Wednesday, May 31, 2006

More IPTV and its affect on Advertising


I'd like to point you to an interesting article entitled Addressable IPTV Advertising: Dramatically Increasing Advertising Revenue per Viewer. It has some good stats and thoughts regarding the IPTV world and addressable advertising.

The author states:

One aspect of the radical change envisaged with IPTV is that TV advertising will become much more personalized. Whilst viewers are watching the same content, the ads that are played out to them can be varied according to demographics, shopping habits and personal preferences, so that advertising becomes a lot more relevant.

Why? Because of addressability in the IP world. Yes I agree, but many other things have to change as well. First we have to start with how ads are sold, some national and some spot. The real question is, how is the IPTV model different than the current cable TV and network TV models?

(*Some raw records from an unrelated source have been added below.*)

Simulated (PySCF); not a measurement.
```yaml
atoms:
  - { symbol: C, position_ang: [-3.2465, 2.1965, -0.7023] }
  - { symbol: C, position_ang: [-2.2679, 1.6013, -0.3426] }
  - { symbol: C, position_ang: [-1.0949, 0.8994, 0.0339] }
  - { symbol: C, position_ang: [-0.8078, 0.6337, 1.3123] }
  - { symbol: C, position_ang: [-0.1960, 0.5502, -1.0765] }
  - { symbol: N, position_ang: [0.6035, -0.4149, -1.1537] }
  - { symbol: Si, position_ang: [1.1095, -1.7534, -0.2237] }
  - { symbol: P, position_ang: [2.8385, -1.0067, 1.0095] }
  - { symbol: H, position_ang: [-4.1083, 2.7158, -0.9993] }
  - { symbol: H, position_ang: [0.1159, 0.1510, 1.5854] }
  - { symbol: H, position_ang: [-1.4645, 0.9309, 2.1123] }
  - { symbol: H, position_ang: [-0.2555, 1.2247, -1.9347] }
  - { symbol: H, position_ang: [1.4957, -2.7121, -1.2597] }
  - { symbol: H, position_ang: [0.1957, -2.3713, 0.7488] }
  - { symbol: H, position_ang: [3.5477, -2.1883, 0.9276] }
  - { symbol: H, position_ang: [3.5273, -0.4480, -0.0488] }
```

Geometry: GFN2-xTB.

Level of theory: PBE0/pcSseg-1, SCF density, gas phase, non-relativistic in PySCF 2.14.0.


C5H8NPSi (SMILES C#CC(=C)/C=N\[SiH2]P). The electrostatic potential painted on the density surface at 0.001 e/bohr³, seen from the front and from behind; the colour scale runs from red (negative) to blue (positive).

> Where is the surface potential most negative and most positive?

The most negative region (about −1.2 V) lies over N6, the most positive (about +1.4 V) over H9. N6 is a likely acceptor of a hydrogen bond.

First of all, in an IPTV world, theoretically there will be an explosion of content beyond the programming we currently see. Networks will continue to generate content, but they will face even more competition with more specialized content providers. I suspect it'll even get into the user created content arena. After all, the Internet really is the great equalizer! But the service providers will control the funnel early on and thus control the content available. After a while, even more innovative ways will be developed to make more, if not all content available through this medium. I don't know how the FCC plays in all of this, but they'll try. I'm sure there will be a ruling somewhere down the pike that classifies IPTV as they do the Internet today. In this world, ads probably won't follow content, but content will follow ads. Instead of attaching their ads to specific content in order to reach their audience, advertisers will attach their ads to targeted lists of consumers whatever they might be watching. The content providers will get their cut, but the way ads are bought will be quite different.

This is speculation on my part, but this is a scenario that to me has merit.